Alumni Spotlight

February 7, 2020

TDHappy New Years!  To begin the 2020 school year, we would like to introduce our first Alumni of the semester, Teresa Dovelpage.  Teresa Dovalpage is a Cuban transplant now firmly rooted in New Mexico. She came to the Land of Enchantment in 2002 to enroll in the UNM Spanish doctoral program.

“I have the fondest memories of that time,” she said. “The books that I studied in our classes will always be associated in my mind with the professors and classmates that helped me see them through new eyes. I remember Dr. Kimberle López explaining the structure of La Casa Verde and bringing a tape recorder to the classroom so we could hear Vargas Llosa’s voice reading a chapter. Maravilloso! I also remember a theater play where Carmen Julia Holguín Chaparro and I acted, and many wonderful poetry recitals.”

Teresa is the author of nine published novels—six in Spanish and three in English, and three collections of short stories. Her novella El Difunto Fidel was a winner of the Rincon de la Victoria Award and Muerte de un murciano en La Habana was a runner-up for the Herralde Award in Spain.

“My theater play La hija de La Llorona was the result of a paper I wrote for Dr. Lamadrid’s class on Southwest legends,” she said. “And my novel La Regenta en La Habana (Edebé 2012, Spain) was inspired by Clarín’s La Regenta that we studied in Dr. López class.”

She also wrote Las Muertas de la West Mesa (The West Mesa Murders, based on a real event), Sisters in Tea/ Hermanas en Té, and Death by Smartphone/ Muerte por Smartphone, bilingual novellas that appeared in serialized format in The Taos News.

After graduating in 2008 Teresa moved to Taos and taught part-time at UNM-Taos for several years. She continued writing fiction, though she also freelanced for The Taos News, publishing weekly articles in English (lifestyles and business), and in Spanish for El Crepúsculo.

“Being a journalist allowed me to see the other side of writing, where you can’t just wait for ‘the muse’ to come,” she said. “It was the best possible training for a writer.”

Her most recent novel is Death Comes in through the Kitchen, which was published by Soho Crime last March.

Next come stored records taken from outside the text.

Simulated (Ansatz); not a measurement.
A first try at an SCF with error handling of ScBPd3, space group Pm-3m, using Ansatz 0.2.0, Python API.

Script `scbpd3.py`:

“It’s a culinary mystery set in Havana that includes authentic Cuban recipes,” Teresa said. “I gained a few pounds while writing it because I had to taste everything before putting it into print, que no?”

 This is the first volume in a Havana series. The second, Queen of Bones, will be published in 2019.

In 2017 Teresa and her husband moved to Hobbs, where she currently teaches Spanish and ESL at New Mexico Junior College.

“I’ve devoted more time to my fiction writing than my academic career,” Teresa admits. “But I also enjoy interacting with my students and being part for the first time of college life as a fulltime professor. Escribir y enseñar, writing and teaching are my passions, and I’m very happy to combine them.”